Once the spacecraft is launched, it is scheduled to fly past Mars by April 2009; after more than four years of travel, the spacecraft will rendezvous with Vesta in 2011. Dawn will then orbit the asteroid for approximately nine months before it leaves in 2012 on a three-year journey to Ceres, to begin orbiting that planet in 2015.
"I think of Dawn as two journeys," said Russell, who proposed the mission to NASA. "One is a journey into space. This is analogous to what ancient explorers did — [they] knew there was unexplored territory and wanted to discover what was there. We're going to explore a region for the first time to find out what the conditions are today."
Dawn's other journey will transport scientists back in time, so to speak, to the early solar system.
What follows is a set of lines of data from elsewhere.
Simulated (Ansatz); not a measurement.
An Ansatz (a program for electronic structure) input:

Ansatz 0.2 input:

"Ceres and Vesta have been altered much less than other bodies," Russell said. "The Earth is changing all the time. The Earth hides its history, but we believe that Ceres and Vesta, formed more than 4.6 billion years ago, have preserved their early record [which is] frozen into their ancient surfaces. By looking at the surface and how it was modified by the bombardment of meteoroids, we will get an idea of what the early conditions of Ceres and Vesta were and how they changed."
Scientists are also eager to discover whether Ceres harbors life. "Evidence indicates it has substantial water or ice beneath its rocky crust," Russell said. "Our instruments on board will be able to determine whether there is water."
Dawn is expected to send back high-resolution images of previously unseen worlds, including perhaps mountains, canyons, craters and ancient lava flows. Dawn will also generate spectra that will help scientists identify geologic minerals. UCLA graduate students and postdoctoral scholars will work on the mission, including helping to analyze data.
Russell is hard at work, bringing together the mission's partners, managing the budget and participating in all major decisions.
"I'm putting my entire being into doing this mission. It's all-consuming, but fun," said Russell of the 80-hour weeks he has been working.